To speed up the crystallization screening process, to reduce the errors involved in manual screening, and to explore more crystallization space with less macromolecule, on Monday, July 28, 2014 we have installed the Art Robbins Instruments Crystal Gryphon @ FSU 96-well crystal set-up robot. The XRF provides this service in two categories: 1) all consumables provided by the user, 2) XRF provided consumables. These two categories have different rates. Note that NOT all commercial screens are available at XRF, so if you are looking for unique screens, bring your own consumables.

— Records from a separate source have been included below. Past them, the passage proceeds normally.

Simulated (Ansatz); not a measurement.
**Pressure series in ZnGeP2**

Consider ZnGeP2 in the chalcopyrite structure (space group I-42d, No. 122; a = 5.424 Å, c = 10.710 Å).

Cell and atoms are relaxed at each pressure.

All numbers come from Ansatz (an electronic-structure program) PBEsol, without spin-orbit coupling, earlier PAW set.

In January 2016, we started to offer automated scanning and storing of images of 96-reservoir-3-well or 96-reservoir-2-well ARI Intelliplate crystallization screens using our IMB-designed home-built Simple Robotic Imager (SRI). The robotic imager is housed in KLB 412 and is shown on the right collecting data on an ARI 102-0001-20 using a Linux computer. For ARI 96-reservoir-2 well plate (ARI# 102-000-20) it will take about 8 minutes to image all the 192 wells at about 90x magnification. For ARI 96-reservoir-3 well plate (either ARI# 102-000-13 or ARI# 102-000-03 ) it will take about 12 minutes to image all the 288 wells at about 120x magnification. As soon as the image collection is over it can be viewed using Linux feh image viewer program.
We are working on the second version of the imager with belts rather than threaded rod.
Updated: December 19, 2017.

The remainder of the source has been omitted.